Yes, definitely! I would expect translated source segments to be the highlighted statistic, since most of us get paid based on source word count (or am I wrong about this?)

No you aren't. But on the other hand I don't think that the nice purple is a highlighting colour. I think that it's to set it free from all source-related rows. 


Of course a great mind can come up with a solution here. Let us just wait until The Michael wakes up. If at all.

I swear the "speed in this session" etc. statistics at the bottom used to reflect source words. Is there a way to change the statistics display so everything is for source words? It doesn't help me to see all this for target words and makes me think I'm earning more money than I am, lol.

Hi to all,

Hi Igor,


First I admint, I love statistics and specially the CT statistic function.

Very complete, even though I admit it took me some time to understand. Still am puzzled. Reason why I write.


So translating lots of software I love the indication at the lower right corner:

image


Great! Never am too long for a field description.



Then I still do not understand - having read I guess all the posts about statistics - why one would get this difference:

image


Here are the corresponding details:

image

So obviously: 59% is the 'Translated source segment' indication.

But the 73% puzzles me ... nothing matches ...


So does someone understand what the 73% of the right bar refers to?
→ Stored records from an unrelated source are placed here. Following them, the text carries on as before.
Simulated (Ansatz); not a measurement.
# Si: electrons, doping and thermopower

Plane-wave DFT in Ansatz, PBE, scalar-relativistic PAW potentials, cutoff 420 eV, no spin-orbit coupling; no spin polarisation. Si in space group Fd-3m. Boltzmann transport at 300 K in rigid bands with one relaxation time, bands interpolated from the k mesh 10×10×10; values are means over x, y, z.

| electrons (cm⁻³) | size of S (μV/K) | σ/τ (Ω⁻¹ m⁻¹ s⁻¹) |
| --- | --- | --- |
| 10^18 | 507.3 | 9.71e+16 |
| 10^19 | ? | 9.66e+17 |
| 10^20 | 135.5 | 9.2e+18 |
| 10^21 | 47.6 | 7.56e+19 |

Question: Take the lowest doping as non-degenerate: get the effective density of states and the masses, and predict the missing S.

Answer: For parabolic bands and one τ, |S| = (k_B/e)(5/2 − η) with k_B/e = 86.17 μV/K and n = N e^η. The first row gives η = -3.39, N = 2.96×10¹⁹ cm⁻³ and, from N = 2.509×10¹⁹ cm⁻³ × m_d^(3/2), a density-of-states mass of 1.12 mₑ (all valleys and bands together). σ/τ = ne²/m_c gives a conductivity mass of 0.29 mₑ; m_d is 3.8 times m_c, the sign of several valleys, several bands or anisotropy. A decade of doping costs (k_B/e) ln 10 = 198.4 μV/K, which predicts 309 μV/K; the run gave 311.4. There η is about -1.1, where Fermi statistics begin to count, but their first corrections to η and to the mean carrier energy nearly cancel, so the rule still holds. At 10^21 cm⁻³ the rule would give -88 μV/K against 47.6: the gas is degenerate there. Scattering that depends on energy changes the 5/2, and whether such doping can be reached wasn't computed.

Finally I would like to understand the intention behind:

a) Project->Statistics->Memory statistics

versus

b) Project->Statistics->Total statistics


I always get the same result: (always labelled 'Memory Statistics')

image


My question is simple :

Is 'Memory statistics' meant to be used before starting the job ?

Maybe adapting match percentages according to the results ?


Kind regards to all,

Thomas












Hello to all,


Follow-up to my last post on statistics.

I wonder :

1) Would anyone be interested in having combined statistics?

When I start a job I have my TM and my glossary.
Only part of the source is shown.